The Honor of Wallingford was a great landed estate of the kind William the Conqueror carved out for his leading men after his successful conquest of England in 1066. Encompassing properties dispersed across seven counties around the great castle of Wallingford on the River Thames, the lordship of Wallingford was unusual among baronial estates in being vested with apparently vast jurisdictional powers that set it outside the normal scope of royal administration. At the same time, the honor of Wallingford was a extremely closely connected to the king and royal family, forming part of a princely appendage to support younger sons of the monarch. In 1337 it became the core of the Duchy of Cornwall, the estate that has supported the eldest sons of English monarchs ever since.

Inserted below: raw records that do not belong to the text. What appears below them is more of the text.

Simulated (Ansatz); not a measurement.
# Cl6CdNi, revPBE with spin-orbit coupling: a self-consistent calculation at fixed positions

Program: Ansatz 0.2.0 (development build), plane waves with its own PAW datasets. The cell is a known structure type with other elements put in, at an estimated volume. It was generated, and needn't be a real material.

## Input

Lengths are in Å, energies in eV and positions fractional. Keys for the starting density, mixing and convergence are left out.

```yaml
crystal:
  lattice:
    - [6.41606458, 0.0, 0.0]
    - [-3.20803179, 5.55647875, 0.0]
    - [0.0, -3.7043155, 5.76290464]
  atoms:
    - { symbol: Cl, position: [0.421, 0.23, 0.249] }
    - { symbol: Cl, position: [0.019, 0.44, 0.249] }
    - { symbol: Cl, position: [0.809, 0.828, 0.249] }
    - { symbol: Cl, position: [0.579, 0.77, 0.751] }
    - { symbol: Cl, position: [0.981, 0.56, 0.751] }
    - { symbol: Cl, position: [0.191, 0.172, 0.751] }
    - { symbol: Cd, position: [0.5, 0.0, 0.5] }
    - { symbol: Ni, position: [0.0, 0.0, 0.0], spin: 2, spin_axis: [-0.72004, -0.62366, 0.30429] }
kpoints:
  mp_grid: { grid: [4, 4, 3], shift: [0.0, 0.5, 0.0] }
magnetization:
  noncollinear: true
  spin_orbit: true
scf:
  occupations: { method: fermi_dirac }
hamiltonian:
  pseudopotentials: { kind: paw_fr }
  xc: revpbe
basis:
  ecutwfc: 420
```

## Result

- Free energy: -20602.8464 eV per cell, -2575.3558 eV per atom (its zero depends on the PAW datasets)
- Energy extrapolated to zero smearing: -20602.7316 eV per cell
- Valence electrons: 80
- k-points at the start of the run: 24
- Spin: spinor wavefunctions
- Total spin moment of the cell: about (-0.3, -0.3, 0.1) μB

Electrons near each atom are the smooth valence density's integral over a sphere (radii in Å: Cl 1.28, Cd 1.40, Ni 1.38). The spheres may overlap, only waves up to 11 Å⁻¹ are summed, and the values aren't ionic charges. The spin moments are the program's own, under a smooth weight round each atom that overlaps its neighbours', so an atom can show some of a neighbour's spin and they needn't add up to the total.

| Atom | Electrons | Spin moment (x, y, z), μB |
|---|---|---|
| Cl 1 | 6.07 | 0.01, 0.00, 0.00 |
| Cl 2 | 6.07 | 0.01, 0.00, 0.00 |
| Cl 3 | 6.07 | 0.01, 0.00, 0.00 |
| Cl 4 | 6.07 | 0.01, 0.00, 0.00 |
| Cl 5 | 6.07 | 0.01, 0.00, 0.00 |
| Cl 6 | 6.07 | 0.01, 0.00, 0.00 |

The centuries after the Norman Conquest witnessed profound change in the society and economies of Western Europe. In England the already powerful monarchy developed an administrative system of unprecedented complexity and power, while changes in ideas about law and custom, social hierarchy and land ownership, as well as the role of the monarch in relation to his subjects, helped to form a system of government that began to resemble the early modern parliamentary state. Through close analysis of the lords and tenants of the honor of Wallingford and the ways in which they interacted with one another and with the agents of the English church and monarchy, it is possible to gain a unique perspective on the ways in which power was mediated in society during this time of change and state-formation.

Dr Tilley's research on the honor of Wallingford is focused on original research of both published and unpublished sources produced by both local religious houses and the records of central government preserved in the UK National Archives.